The Marksman: A BBC drama from 1987

The other day I blogged about the Channel 4 drama Brond from 1987. Since then, I have not only had a tweet from John Hannah, I have swapped tweets with the person who played the boy on the bridge in its extraordinary opening:

But there is another television drama I remember from that year that is even more obscure. Some sources even maintain it was never shown, but I know they are wrong because I watched it.

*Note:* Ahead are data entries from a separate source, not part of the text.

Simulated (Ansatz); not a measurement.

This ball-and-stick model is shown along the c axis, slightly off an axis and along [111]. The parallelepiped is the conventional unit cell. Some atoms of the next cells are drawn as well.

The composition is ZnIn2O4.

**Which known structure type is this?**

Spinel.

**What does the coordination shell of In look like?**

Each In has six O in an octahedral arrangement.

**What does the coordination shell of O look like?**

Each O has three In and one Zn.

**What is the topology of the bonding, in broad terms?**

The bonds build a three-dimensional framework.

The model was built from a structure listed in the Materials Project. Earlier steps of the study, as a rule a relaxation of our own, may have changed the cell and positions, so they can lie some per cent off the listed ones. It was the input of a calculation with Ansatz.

The Marksman was due to be shown in August 1987, but suddenly became controversial because of the Hungerford massacre. Here is Robin Corbett, Labour MP for Birmingham Erdington, speaking in the Commons in December of that year:
I suspect that the House will want to take this matter more seriously than does the hon. Member for Thanet, North (Mr. Gale). Does the Minister agree that it would be quite proper to request the BBC to change its decision to start showing the three-part series "The Marksman", which was withdrawn immediately after the violence at Hungerford? The pain and distress that would be caused by that film, which I understand concerns a character who goes round blowing people apart in order to get what he considers to be vengeance, would hit immediately those families in Hungerford and elsewhere who have been involved in shooting incidents.
But the BBC did show The Marksman, though it seems to have been re-edited in the light of events in Hungerford. It remained, however, a gory drama in which a hitman revenged the killing of his young son.

The cast list is impressive: David Threlfall, Richard Griffiths, James Ellis, Leslie Ash, Craig Charles. And the theme music was by Richard Thompson, aided by some poetry written and performed by Charles.

Yet today there is not a clip from The Marksman to be found on Youtube and nor will you find any of Richard Thompson's music there.

What I recall most of all is the performance of Michael Angelis, a stalwart of BBC dramas in those days.

He played a club owner who, after auditioning a new comic, would put an arm around his shoulders and say: "It's not enough to be Irish [or Jewish or whatever]: you've got to be funny." Then he would slip a banknote into the comic's top pocket and say: "But don't ever change."

I think his fondness for that last phrase did for him when he used it in what was meant to be an anonymous phone call.

I don't suppose The Marksman will ever be seen again, but I still use the "It's not enough to be..." line today when I see some new comedians on television.